The impact of oil markets on Forex trading

30.11.2015

The Forex market, as you may know, is the largest market in the world, in which take place transactions on purchase and sale of foreign currencies. The daily trading volume of this market can reach one and a half trillion dollars. The difference between Forex and other markets is that it has no physical location and central exchange. Its operation is through a network of banks, corporations and individual traders who are provided by Forex brokers.

Any speculator, who has experience in the Forex market, understands that there should be a balance so that the financial markets could function optimally. We know that Forex market has a certain relationship with other markets.

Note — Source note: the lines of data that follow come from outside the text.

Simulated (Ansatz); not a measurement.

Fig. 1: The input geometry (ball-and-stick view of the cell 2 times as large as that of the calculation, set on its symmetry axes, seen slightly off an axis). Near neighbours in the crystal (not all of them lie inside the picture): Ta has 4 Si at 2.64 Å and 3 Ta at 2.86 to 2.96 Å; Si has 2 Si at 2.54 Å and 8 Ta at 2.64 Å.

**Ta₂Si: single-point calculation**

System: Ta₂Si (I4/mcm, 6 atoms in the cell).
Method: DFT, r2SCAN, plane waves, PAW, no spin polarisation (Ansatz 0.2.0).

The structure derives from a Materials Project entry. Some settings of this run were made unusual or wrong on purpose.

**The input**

The international currency market is linked with commodity, stock and metals markets. The reasons for this dependence are in the fact that all the material, which is something that you can buy or sell, is connected with currency. In addition, all currencies are dependent on the material and commodity values.

Forecasting in the Forex market

The forecast in Forex plays a significant role and is based on current and future market trends by using the available data and facts. By forecasting the direction of the economy, the stock market and individual securities, analysts rely on the statistics of technical and fundamental nature.

For example, if a trader deals with currencies, he cannot ignore the oil prices, even though he does not buy or sell it at all. This is due to the fact that many of the most popular currency pairs can fall or grow depending on oil price variation per barrel. In the last decade, the price of "black gold" has acquired the properties of an important indicator of the global economy. According to experts, this situation won’t change very soon. The relationship between the oil price and the economy of a large number of states has the following factors:

- The growth of oil prices provides a significant economic benefit for the states with healthy supplies of crude oil;

- If oil prices fall, the economic benefit is for those countries that are dependent on commodity imports. Because otherwise, with higher oil prices, their economy loses;

- The state currencies on Forex are as strong as the economy of those particular countries.

- In the event of an economic collapse, the currency is losing value at the rate exchange.

Experts in the oil market have no consensus about the direction of oil prices, as well as how much will last the volatility. The economic theory implies that high oil prices hold back the spending of consumer nature. This situation will persist until the oil will remain the main source of hydrocarbons for the economies of industrialized nations. The price of goods is highly dependent on the price of oil barrel. With the growth of the oil price, the price of production and supply of consumer goods also increases. In addition, the spending of individual consumers gets also higher, because they have to pay more for motor fuel and for heating their homes. As a result, there is formed a downward trend in the economy of the state. This continues until the point of conversion of the downward trend in upward.

How this will be reflected in the Forex market?

Within Forex, the currency rates are often determined based on the economic health of particular states. When the economy is stable and it has a positive trend, it will influence the exchange rate of the national currency, which will increase in value. With a weaker economy, the national currency will fall against other currencies. So, considering that the oil prices go up or are stable, the following can be stated:

- The currencies of the countries that produce oil and are involved in its export will go up;

- If a country is dependent on oil imports, its currency will fall against other currencies;

- The most profitable trades will be among the countries that export oil and those that import it.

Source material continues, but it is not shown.